SNA (Buenos Aires) — Julio Le Parc is considered one the founders of kinetic art, and of op art. Today, at 90 years of age, Le Parc has become a living legend. Fittingly, his home country, Argentina, celebrated his anniversary with a blockbuster retrospective at the prestigious Kirchner Cultural Centre in Buenos Aires. The exhibition is titled Julio Le Parc: A Visionary, and is running from July 19 until November 10, 2019.

Le Parc was born in a small, provincial town in 1928. He moved to the capital, Buenos Aires, when he was barely 13, where he studied at the Institute of Fine Arts. The talented youngster soon became part of the abstract avant-garde collective, established in the 1940s by adventurous intellectuals and artists. Amongst these was the prominent Italian-Argentinian artist Lucio Fontana. Inevitably, Le Parc fell under the spell of the ‘Maestro.’

1958 marks the great transition in Le Parc’s life, for he travelled to Paris, France, where he has lived ever since. Although nearly penniless, as soon as he felt settled in Paris, he began to work earnestly.

“I devoted all my time to create ‘something’ that I sensed was about to emerge.” Nowadays we understand that the ‘something’ that so motivated Le Parc was his urge to come up with a different kind of art; art that could be participative, immersive, and that included movement in its composition. It can be said that Le Parc anticipated today’s omnipresent virtual reality.

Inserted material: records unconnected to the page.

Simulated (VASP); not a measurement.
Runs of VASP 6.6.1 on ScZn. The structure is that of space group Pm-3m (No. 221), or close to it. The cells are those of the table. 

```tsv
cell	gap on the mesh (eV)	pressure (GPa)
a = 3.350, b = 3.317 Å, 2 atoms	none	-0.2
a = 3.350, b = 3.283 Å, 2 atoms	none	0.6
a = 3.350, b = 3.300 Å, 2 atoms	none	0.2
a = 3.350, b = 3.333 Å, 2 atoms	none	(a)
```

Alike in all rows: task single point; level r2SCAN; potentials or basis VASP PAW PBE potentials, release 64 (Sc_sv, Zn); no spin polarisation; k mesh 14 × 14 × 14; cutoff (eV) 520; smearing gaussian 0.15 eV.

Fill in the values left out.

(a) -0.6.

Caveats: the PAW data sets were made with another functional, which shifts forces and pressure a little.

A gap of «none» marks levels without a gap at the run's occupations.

At the beginning of his career, Le Parc felt attracted by the Russian school of Constructivism, as well as to Mondrian theories, which introduced the option to produce art that’s based on geometry. Interested by the problems of form and participation, Le Parc gradually developed an approach that examined the interrelationship between various artistic practices. Many of Le Parc’s succeeding themes revolve around these early reflections.

In 1960, Le Parc launched, Groupe de Recherche d’Art Visuel (GRAV) together with fellow artists Jesús Rafael Soto, Carlos Cruz-Diez, Victor Vasarely, Georges Vantongerloo, François Morellet, and Denise Renee. Its members aimed to fuse individual identities into a communal one. For that purpose, they staged activities that were called Labyrinths. The spectator was invited to enter rooms designed with the aim to stimulate their five senses.

Their goal was to demolish existing barriers between art institutions and the public. For this they requested people in the streets to join their activities. Often, they drove in a van for a day’s time around Paris, staying approximately two hours at different areas of the city producing ‘events’ that any passerby could join in. They wished to achieve a sort of democratization of art, freeing spectators from the hierarchical impositions of museums, galleries, and artists.

The GRAV members admired the ‘destabilizing effect’ produced by Victor Vasarely paintings. They favored images created without a clear focal point, for through distortion, confusion is born. Such compositions forced the viewer to reconsider the act of seeing. In their view, confusion could be considered a portion of the journey for freedom. From early on, Le Parc’s palette consisted of fourteen pure colors that were rotated to see them appear and disappear. Line, light, shadow, and movement were employed to transform fixed forms into moving ones by employing mirrors and other simple devices. Eventually, his interest shifted towards experimenting with the peripheral view. Seeking to achieve instability led him into dematerializing solid constructions, while also augmenting the role of light as a fundamental element of his opus.

The group believed in the power of art as a tool that served to awaken the equalitarian political spirit that lay dormant in the French people. The artists were very much in syntony with the agitated Paris of the 1960s, sympathizing with the student movement of 1968. Due to his activism, Julio Le Parc ended up being deported from France. In those days, foreign residents weren’t allowed to join political causes. Le Parc was a foreigner who dared to design posters supporting a demonstration organized by factory workers from the automotive company Renault. Ultimately, thanks to the strong pressure exercised by a distinguished group of artists and intellectuals, the artist was permitted to return to France.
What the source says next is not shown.